RDF Site Summary, the first version of RSS, was created by Dan Libby and Ramanathan V. Guha at Netscape. It was released in March 1999 for use on the My.Netscape.Com portal. This version became known as RSS 0.9. In July 1999, Dan Libby of Netscape produced a new version, RSS 0.91, which simplified the format by removing RDF elements and incorporating elements from Dave Winer's news syndication format. Libby also renamed the format from RDF to RSS Rich Site Summary.



Semantic Web

The Semantic Web is an extension of the World Wide Web to make Internet data machine-readable. To enable the encoding of semantics with the data, technologies such as Resource Description Framework (RDF) and Web Ontology Language (OWL) are used. Tim Berners-Lee originally expressed his vision of the Semantic Web in 1999 as follows:

I have a dream for the Web [in which computers] become capable of analyzing all the data on the Web – the content, links, and transactions between people and computers. A "Semantic Web", which makes this possible, has yet to emerge, but when it does, the day-to-day mechanisms of trade, bureaucracy and our daily lives will be handled by machines talking to machines. The "intelligent agents" people have touted for ages will finally materialize.

UNICEF’s Open Data

UNICEF’s Open Data leads the collection, validation, analysis, use and communication of the most statistically sound, internationally comparable data on the situation of children and women around the world. It upholds the quality, integrity and organization of these data and makes them accessible as a global public good on the website.


WHO's Open Data

The World Health Organization (WHO) is a specialized agency of the United Nations responsible for international public health. It works to provide the needed health and well-being evidence through a variety of data collection platforms.

World Health Organization



Microformats (sometimes abbreviated μF) are a set of defined HTML classes created to serve as consistent and descriptive metadata about an element, designating it as representing a certain type of data (such as contact information, geographic coordinates, events, blog posts, products, recipes, etc.). They allow software to process the information reliably by having set classes refer to a specific type of data rather than being arbitrary. Microformats emerged around 2005 and were predominantly designed for use by search engines and aggregators such as RSS.



Open Definition

The Open Definition is a document published by the Open Knowledge Foundation (OKF) (previously Open Knowledge International) to define openness in relation to data and content. It specifies what licenses for such material may and may not stipulate, in order to be considered open licenses. The definition itself was derived from the Open Source Definition for software. OKI summarize the document as: Open means anyone can freely access, use, modify, and share for any purpose (subject, at most, to requirements that preserve provenance and openness).

Linked Data

Linked Data is structured data which is interlinked with other data so it becomes more useful through semantic queries. It builds upon standard Web technologies such as HTTP, RDF and URIs, but rather than using them to serve web pages only for human readers, it extends them to share information in a way that can be read automatically by computers. Part of the vision of linked data is for the Internet to become a global database. The term was coined by Tim Berners-Lee.
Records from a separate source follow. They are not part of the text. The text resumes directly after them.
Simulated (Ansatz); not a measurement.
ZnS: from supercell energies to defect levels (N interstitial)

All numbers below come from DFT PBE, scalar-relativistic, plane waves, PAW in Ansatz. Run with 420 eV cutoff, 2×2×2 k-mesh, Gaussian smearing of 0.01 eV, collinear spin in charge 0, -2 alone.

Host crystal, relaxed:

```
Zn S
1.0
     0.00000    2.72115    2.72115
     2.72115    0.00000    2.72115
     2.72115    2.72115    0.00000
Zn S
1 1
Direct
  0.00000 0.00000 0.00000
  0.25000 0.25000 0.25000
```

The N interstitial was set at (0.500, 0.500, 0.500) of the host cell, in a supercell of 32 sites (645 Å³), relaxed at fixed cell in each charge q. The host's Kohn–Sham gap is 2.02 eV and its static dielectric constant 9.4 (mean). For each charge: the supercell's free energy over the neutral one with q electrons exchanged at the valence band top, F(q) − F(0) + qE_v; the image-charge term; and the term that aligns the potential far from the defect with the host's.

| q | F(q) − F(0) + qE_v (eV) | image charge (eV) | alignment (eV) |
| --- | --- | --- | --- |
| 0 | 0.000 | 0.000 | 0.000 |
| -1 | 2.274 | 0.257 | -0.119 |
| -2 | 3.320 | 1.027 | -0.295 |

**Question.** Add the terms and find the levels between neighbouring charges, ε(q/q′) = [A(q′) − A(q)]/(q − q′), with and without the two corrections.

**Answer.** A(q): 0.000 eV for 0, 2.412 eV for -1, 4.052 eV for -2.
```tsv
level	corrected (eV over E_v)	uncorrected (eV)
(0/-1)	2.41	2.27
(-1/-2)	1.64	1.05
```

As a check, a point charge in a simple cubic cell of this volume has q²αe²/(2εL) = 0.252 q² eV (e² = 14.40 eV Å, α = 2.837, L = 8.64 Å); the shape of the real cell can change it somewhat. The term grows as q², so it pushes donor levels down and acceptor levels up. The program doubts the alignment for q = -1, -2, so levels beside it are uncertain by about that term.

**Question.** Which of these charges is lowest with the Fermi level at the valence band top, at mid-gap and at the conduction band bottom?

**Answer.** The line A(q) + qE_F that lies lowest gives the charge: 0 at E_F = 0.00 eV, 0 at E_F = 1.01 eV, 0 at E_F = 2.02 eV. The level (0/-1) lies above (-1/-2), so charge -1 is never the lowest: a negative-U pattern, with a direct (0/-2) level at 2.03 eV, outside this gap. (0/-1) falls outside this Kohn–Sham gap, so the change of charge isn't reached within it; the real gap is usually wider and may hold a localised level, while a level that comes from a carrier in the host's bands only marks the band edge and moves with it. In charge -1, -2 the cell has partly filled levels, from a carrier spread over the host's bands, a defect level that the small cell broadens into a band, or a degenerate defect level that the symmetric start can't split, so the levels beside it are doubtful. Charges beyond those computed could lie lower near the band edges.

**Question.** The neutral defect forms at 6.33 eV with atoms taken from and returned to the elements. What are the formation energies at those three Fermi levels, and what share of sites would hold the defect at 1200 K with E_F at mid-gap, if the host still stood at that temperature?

DBpedia was created with the goal to extract structured content from the information created in the Wikipedia project. DBpedia allows users to semantically query relationships and properties of Wikipedia resources, including links to other related datasets. DBpedia was initiated in 2007 by Sören Auer, Christian Bizer, Georgi Kobilarov, Jens Lehmann, Richard Cyganiak and Zachary Ives. Tim Berners-Lee described DBpedia as one of the most famous parts of the decentralized Linked Data effort.



Open Data

On December 7, 2007, a meeting held in Sebastopol, California, was designed to develop a set of principles of "open public data." Attendees at this meeting included Tim O’Reilly, Lawrence Lessig, and Aaron Swartz. The result was a publication of the 8 Principles of open public data. Open data is data that can be freely used, re-used and redistributed by anyone - subject only, at most, to the requirement to attribute and sharealike. is a U.S. government website launched in late May 2009 by the then Federal Chief Information Officer (CIO) of the United States, Vivek Kundra. aims to improve public access to high value, machine readable datasets generated by the Executive Branch of the Federal Government. The site is a repository for federal, state, local, and tribal government information, made available to the public. is a UK Government project to make available non-personal UK government data as open data. It was launched in closed beta in September 2009 and publicly launched in January 2010.


Panton Principles

The Panton Principles are a set of principles which were written to promote open science. They were first drafted in July 2009 at the Panton Arms pub in Cambridge. The principles were written by Peter Murray-Rust, Cameron Neylon, Rufus Pollock, and John Wilbanks. They were then refined by the Open Knowledge Foundation and officially launched in February 2010.

World Bank's Open Data

In 2010, the World Bank published its statistical databases and challenged the global community to use the data to create new applications and solutions to help poor people in the developing world. It has provide free, open, and easy access to its comprehensive set of data on living standards around the globe.

World Bank


Open Data Institute

The Open Data Institute (ODI) is a non-profit private company limited by guarantee, based in the United Kingdom. Founded by Sirs Tim Berners-Lee and Nigel Shadbolt in 2012, the ODI’s mission is to connect, equip and inspire people around the world to innovate with data.

Open Data Institute



Wikidata is a collaboratively edited multilingual knowledge graph. The creation of the project was funded by donations from the Allen Institute for Artificial Intelligence, the Gordon and Betty Moore Foundation, and Google, Inc. The development of the project is mainly driven by Wikimedia Deutschland under the management of Lydia Pintscher. On 7 September 2015, the Wikimedia Foundation announced the release of the Wikidata Query Service, which lets users run queries on the data contained in Wikidata. The service uses SPARQL as the query language.



Open Data Policy

In May 2013 Barack Obama issued an executive order which established the Open Data Policy along with a memorandum from the Office of Management and Budget which supported that policy. These policies were developed as a way to promote economic growth and create jobs. An executive order, “Making Open and Machine-Readable the New Default for Government Information,” and another memo, “Open Data Policy: Managing Information as an Asset,” supported his call to create a more participatory, collaborative and transparent government. The White House’s Project Open Data grew out of these memos. It’s a collection of code, tools and case studies to help agencies adopt open data programs and share resources and information on open data.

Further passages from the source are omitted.